The digital era has forced all of us to adapt. Our students are often referred to as digital natives–the idea here being that they have grown up with the digital landscape surrounding their daily life activities. As we’ve grown in The Studio, we recognized that several of our students, even as ninth graders, were heavily involved in learning coding and webdesign. My partner in crime, Nic Carroll, has been our technology Sherpa the last three years, guiding our students through the changing time of computer languages and equipping our students to implement their ideas into real-life projects. There is some incredible products being developed by our students that all begins with testing the limits of computer language in our students in our PBL classroom. The best part? These webdesigns and manipulations incorporate important academic standards in social studies and language arts all the time. There is still a learning curve to all of it, but what we’re seeing, especially out of our current freshmen, is a desire to push boundaries and really learn the content through their design work. (They take great pride in what they create!) This year has opened my eyes to the need for me to know more about these languages.

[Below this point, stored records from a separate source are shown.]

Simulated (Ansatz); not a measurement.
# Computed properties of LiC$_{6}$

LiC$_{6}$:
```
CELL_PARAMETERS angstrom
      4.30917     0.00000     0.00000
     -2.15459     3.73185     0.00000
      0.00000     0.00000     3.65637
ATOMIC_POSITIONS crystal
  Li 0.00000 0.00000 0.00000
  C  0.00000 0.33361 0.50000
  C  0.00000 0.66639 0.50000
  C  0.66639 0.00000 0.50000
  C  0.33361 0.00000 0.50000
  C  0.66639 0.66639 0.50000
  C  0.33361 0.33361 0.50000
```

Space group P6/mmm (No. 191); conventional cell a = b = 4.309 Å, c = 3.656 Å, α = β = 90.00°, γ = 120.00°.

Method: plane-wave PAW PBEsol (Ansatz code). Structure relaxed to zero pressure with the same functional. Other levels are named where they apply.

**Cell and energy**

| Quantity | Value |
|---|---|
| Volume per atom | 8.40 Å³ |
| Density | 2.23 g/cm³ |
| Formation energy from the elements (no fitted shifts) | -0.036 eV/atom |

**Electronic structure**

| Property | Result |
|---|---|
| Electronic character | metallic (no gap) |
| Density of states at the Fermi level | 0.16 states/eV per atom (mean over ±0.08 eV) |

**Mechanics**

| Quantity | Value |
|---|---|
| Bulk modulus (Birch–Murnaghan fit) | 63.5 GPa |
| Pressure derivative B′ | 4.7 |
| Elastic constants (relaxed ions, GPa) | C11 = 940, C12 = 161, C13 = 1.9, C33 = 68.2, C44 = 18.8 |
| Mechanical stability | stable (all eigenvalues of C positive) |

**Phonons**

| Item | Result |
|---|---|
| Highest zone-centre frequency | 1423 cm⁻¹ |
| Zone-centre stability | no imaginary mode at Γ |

This summer I will spend a good deal of time at CodeAcademy.com. The site has a plethora of easy-to-follow tutorials and practices to learn coding languages. If you’re anything like me and lack some of the more complicated computer skills, then this is a great place to learn. We already send students here all the time to learn on their own at times. My goal is to learn at least html 5 this summer and maybe more. The idea is that I’ll be able to help my students further their tech-in-project capabilities if I too am more proficient in my knowledge.
If you’re using a lot of tech in your current PBL classroom, or just want to do more in your regular classroom, consider going to Code Academy or at the least sending your students there!